This essay is in progress.
Spiked, an outlet postured as left-leaning and counter-woke (editor Brendan O’Neill is a “libertarian Marxist"), published “A short history of wokeness” tracing the ideology’s origins to eighteenth- and nineteenth-century Romantics’
backlash against the Enlightenment—specifically against the enthronement of reason as the supreme virtue . . . rather than being a coherent philosophy, Romanticism was characterised by a ‘dissatisfaction with the contemporary world, a restless anxiety in the face of life, a preference for the strange and the curious, a penchant for reverie and dreaming, a leaning towards mysticism and celebration of the irrational’.

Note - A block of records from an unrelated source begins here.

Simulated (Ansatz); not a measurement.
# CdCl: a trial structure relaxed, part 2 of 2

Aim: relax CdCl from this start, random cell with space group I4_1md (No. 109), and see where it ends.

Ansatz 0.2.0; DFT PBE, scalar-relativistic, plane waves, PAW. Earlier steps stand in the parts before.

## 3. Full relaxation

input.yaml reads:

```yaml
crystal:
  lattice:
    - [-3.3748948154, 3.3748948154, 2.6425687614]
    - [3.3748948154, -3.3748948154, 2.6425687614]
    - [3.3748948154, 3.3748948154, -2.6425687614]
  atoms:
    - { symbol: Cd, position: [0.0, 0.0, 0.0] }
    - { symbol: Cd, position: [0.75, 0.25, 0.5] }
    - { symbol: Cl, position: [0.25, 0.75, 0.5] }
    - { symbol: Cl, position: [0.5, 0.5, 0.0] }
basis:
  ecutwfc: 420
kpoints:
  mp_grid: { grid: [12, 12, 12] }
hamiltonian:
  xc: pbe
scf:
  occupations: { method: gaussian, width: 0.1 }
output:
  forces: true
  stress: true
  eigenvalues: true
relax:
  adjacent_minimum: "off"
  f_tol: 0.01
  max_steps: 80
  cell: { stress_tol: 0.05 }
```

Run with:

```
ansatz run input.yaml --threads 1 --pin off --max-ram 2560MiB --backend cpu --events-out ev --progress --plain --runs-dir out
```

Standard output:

Apart from “dissatisfaction with the contemporary world” none of this is germane, and the patronizing tone is just as obnoxious as anything from the other side. More substantively, Matt Taibbi credits Herbert Marcuse as wokeness’s progenitor:
Often called the “Father of the New Left,” and the inspiration for a generation of furious thought-policing nitwits of the Robin DiAngelo school, Marcuse was a great intellectual. Most Americans have never heard of him—he died in 1979—but his ideas today are as ubiquitous as Edison’s lightbulbs. He gave us everything from “Silence Equals Violence” to “Too Much Democracy” to the “Crisis of Misinformation” to In Defense of Looting to the 1619 Project and Antiracist Baby, and from the grave has cheered countless recent news stories…
However, if we are looking for the origins of virtue signaling, we must go to Machiavelli.
Chapter 18 of The Prince, a scant four paragraphs, contains enough to receive no less than seven chapters of rebuttal in the Anti-Machiavel I edited (see Politics page of this website or here for a PDF). They are as follows:
1. A prince should wish to be esteemed devout, though he be not so. (The Prince, chapter 18) 126
12. A prince ought to follow the nature of the lion and of the fox, not of the one without the other. (The Prince, chapter 18, 19) 273
18. A prince ought not fear to deceive and to dissemble. (Discourses, II.13; The Prince, chapter 18) 299
19. A prince ought to know how to wind and turn men’s minds. (Discourses, I.42; The Prince, chapter 18) 303
22. Faith, clemency, and liberality are virtues damaging to a prince, but it is good that he has some similitude thereof. (The Prince, chapter 18) 330
23. A prince ought to have a turning and winding wit, that he may show himself cruel and unfaithful when there is need. (The Prince, chapter 18) 350
25. A prince ought to have his mind disposed to turn after every variation of fortune, to make use of a vice when needed. (The Prince, chapter 18, 25) 353
Several years before fleeing the U.S. – not in small part due to all the oppressive social engineering – I started seeing yard signs in affluent neighborhoods like this.
That is just exploding with smug, self-righteous contempt disguised as virtue and tolerance, and you can be sure anyone who puts something like this in their front yard is utterly devoid of convictions or any real virtues. Either that or, as another writer has suggested, they are connected with the state in some way. Women are human and they have rights, except the right to their own bathrooms and sports, that’s bigotry. Humans aren’t illegal yet – give it time – but where laws exist they can be broken, and all countries have laws about immigration. If you want to say there should be no laws about immigration, anywhere, that’s another statement. Science is knowledge, it is incomplete and imperfect and always open to debate and revision; when it becomes dogmatic it is no longer science. Love is love – there are different kinds of love, but if you mean to imply that lust or desire is love, that again is another statement. And what does “kindness is everything” even mean? Kindness is important, but is it everything? What if scientists discover a planet with intelligent life that does not subsist on kindness alone? In nature, is kindness everything? Does this mean humans are altogether different to animals? I believe we are, but does that square with current scientific orthodoxy? Have you thought about this?